It’s been a decade-long dedication to Rugby League in the far western NSW town of Wilcannia for Rhonda Hynch.
It used to be a one-team town – the Wilcannia Boomerangs – run by Rhonda’s father. She used to go and watch the games as a fan.
But about 10 years ago, with Rhonda making her own way in adult life, she thought there needed to be a second team. So, she started the Wilcannia Parntu Warriors and became their president.
Parntu means ‘fish’ in the local indigenous language. The jersey has the earth colours of orange, yellow and brown but Rhonda has insisted the word ‘Respect’ is prominently displayed on the kit.
“That means respect for the opposite team, respect for your own brothers,” Hynch said.
“We don’t treat them as just a sports team. We treat them as family and we show them respect – because we want them to have that on and off the field.”
The NSWRL Indigenous Volunteer of the Year award is well-earned as Rhonda works tirelessly for both the men’s and women’s game.
She also runs the women’s tackling team, the Wilcannia Wildflowers. They beat the Menindee Twisted Sisters 48-8 in the Outback Rugby League (ORL) Grand Final on Sunday 25 July.
It was a case of double celebration for Hynch, with Parntu beating the Boomerangs 32-24 in the men’s ORL decider also on Sunday.
“I’ve worked very hard for a very long time with men of all ages – I’ve got 25 men in the Warriors with the youngest being just 17 years-old,” Hynch said.

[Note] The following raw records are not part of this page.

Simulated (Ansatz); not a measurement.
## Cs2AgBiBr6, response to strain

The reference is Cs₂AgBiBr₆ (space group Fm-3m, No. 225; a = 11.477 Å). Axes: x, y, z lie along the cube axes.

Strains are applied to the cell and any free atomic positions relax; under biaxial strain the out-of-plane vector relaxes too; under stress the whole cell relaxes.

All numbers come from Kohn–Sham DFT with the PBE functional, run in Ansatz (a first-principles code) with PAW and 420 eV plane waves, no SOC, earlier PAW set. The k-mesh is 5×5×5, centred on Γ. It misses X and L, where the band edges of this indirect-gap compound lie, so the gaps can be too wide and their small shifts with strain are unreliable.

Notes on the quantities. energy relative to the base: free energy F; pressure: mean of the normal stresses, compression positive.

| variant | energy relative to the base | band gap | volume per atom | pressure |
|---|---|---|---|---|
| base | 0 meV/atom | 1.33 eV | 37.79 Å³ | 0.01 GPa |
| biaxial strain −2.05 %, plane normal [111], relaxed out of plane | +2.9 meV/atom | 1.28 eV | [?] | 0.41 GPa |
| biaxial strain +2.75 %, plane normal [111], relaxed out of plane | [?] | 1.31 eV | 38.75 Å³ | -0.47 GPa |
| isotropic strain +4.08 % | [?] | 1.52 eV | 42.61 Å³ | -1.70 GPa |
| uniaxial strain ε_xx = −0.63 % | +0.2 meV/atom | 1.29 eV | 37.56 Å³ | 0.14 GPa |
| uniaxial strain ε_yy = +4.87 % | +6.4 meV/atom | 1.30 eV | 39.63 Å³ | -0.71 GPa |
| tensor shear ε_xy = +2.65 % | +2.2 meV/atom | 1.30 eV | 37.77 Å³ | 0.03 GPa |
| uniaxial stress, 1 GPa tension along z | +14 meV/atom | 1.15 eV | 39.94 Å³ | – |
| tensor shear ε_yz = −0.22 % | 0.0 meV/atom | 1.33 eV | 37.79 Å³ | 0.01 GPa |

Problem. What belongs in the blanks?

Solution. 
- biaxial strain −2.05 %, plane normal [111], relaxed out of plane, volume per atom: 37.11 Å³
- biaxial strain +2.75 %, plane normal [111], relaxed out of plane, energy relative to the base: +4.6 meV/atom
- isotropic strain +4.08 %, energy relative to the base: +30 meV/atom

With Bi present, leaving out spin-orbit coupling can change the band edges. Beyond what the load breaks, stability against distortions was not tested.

“And now the women can be a part of it all so I’m enjoying that too. I love my weekends but there’s a part of me that will be glad to have a bit of a break once the footy season is over.
“This award has made me feel a bit teary. I see the happiness on the men’s and women’s faces when they play, and it all seems very worthwhile.
“We have a motto: ‘Win, Lose or Draw It Doesn’t Matter – Get Out There and Have Fun – Enjoy Your Day’.”